Slime may coincide with 'Grunge', the latest media catch phrase, but Laura Godfrey-lsaacs' latest exhibition is far dirtier than its sanitised counterpart in current fashion trends. It has more affinity with Grunge Rock and its obsession with bodily fluids, disfigurement, pain and dirt. The titles - variations on a theme of Slime, Scum, Blob, Dirt, Gunk take the viewer by surprise. They are onomatopoeic insults, slang terms designed to hit you straight between the eyes. They confirm the viewer's instinctive response: what looks like a pile of dirt is unceremoniously called Dirt. What looks like the gum in your mouth is called Gum, and so on. Gratified, the viewer is encouraged to study the canvases more closely, enticed by the translucent browns, greens and reds.

Both titles and texture recall the forbidden indulgences of youth and the grim fascination with bodily functions and disgusting substances. Ghoulish pleasure is derived from picking your nose or from calling someone the 'scum of the earth', a 'slime ball', a 'blob'. They are terms of negation stemming from the most basic functions of nature. Words like slime and sludge evoke chthonic nature and previous preoccupations with the female body inevitably suggest themselves. The activities of the female body are not only autonomous, they are mysterious - something to be feared in the same way one would fear an out of control and gigantic B-movie blob.

Much smaller than previous works, these oils on canvas range from a mere 9" x 9" to 30" x 30", with the exception of Slime, which is part of an earlier series of 6' square canvases. This reduction in size heightens the intimacy already encouraged by the popularity of the titles.

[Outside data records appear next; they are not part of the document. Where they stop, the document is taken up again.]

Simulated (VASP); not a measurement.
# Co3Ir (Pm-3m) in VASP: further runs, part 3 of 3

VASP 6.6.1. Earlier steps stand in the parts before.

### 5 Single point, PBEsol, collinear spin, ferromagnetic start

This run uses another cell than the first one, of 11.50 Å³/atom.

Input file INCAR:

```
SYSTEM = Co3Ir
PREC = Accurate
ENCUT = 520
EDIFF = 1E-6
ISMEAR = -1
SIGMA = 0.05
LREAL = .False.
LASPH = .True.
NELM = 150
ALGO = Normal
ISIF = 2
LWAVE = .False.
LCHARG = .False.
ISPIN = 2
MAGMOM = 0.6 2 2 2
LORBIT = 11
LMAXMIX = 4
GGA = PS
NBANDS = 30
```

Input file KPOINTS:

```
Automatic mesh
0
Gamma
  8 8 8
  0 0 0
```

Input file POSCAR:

It is this immediacy which moves the work on from Pink, produced when Godfrey-lsaacs was Artist in Residence at the Tate Gallery, Liverpool in 1990. A series of twelve vast sugary pink and orange paintings, Pink explored stereotypical representations of the female body. Layers of oil were manipulated to resemble skin and flesh, the surfaces punctured with paint sculpted into three-dimensional nipples and lips and eyes. Despite a proliferation of these recognisable motifs, the effect was deliberately ambiguous.

The paintings seemed, at one level, to celebrate the female body, at another, to mock indulgence in traditional femininity, denoted by the pale pink. Above all, they were making a dig at a male tradition of painting and its representation of the female nude. Recently referred to by one reviewer as 'charming', they just go to show how pretty even feminist discourse can look in pink.

While Godfrey-Isaacs is no longer overtly concerned with representations of the female body, skin-like textures nevertheless continue to predominate. Having explored the relationship between body fluids, natural substances and man-made substances in works such as Cloth, Purple Skin, Rubber and Fluffy (1992), the latest work looks outwards to the environment. The skin-like texture now serves to link the natural world of swamps and bogs, sludge and scum, to bodily functions: excretion, secretion of body fluids, decay and organic growth.

These paintings are suggestive and tactile. Left to react together on the canvas, oil, varnishes and setting agents produce ripples, fissures and bumps. The process is interrupted, meddled with and repeated again and again. Paint literally oozes over the edges of the canvas, pushing paint beyond mere representation until each canvas actually becomes some thing, whether a blob, a brown bubbling bog, or luminous green slime that defies gravity and creeps down the canvas onto the floor.

Amusing and provocative, these paintings use humour to confront the taboo attached to bodily functions and the fear of our time-bomb bodies which threaten to rebel or explode blood, tissue and plasma at any moment. The beige and glutinous Scum, for example, resembles regurgitated porridge. It is disturbingly attractive. As with all these paintings, your first reaction is to dare to touch the revolting surface, half wondering if your finger will be swallowed up by whatever lurks beneath the diaphanous surface. Intrigued by its autonomy, Godfrey-lsaacs explores the possibilities of paint itself as a substitute for figuration as well as its sculptural potential.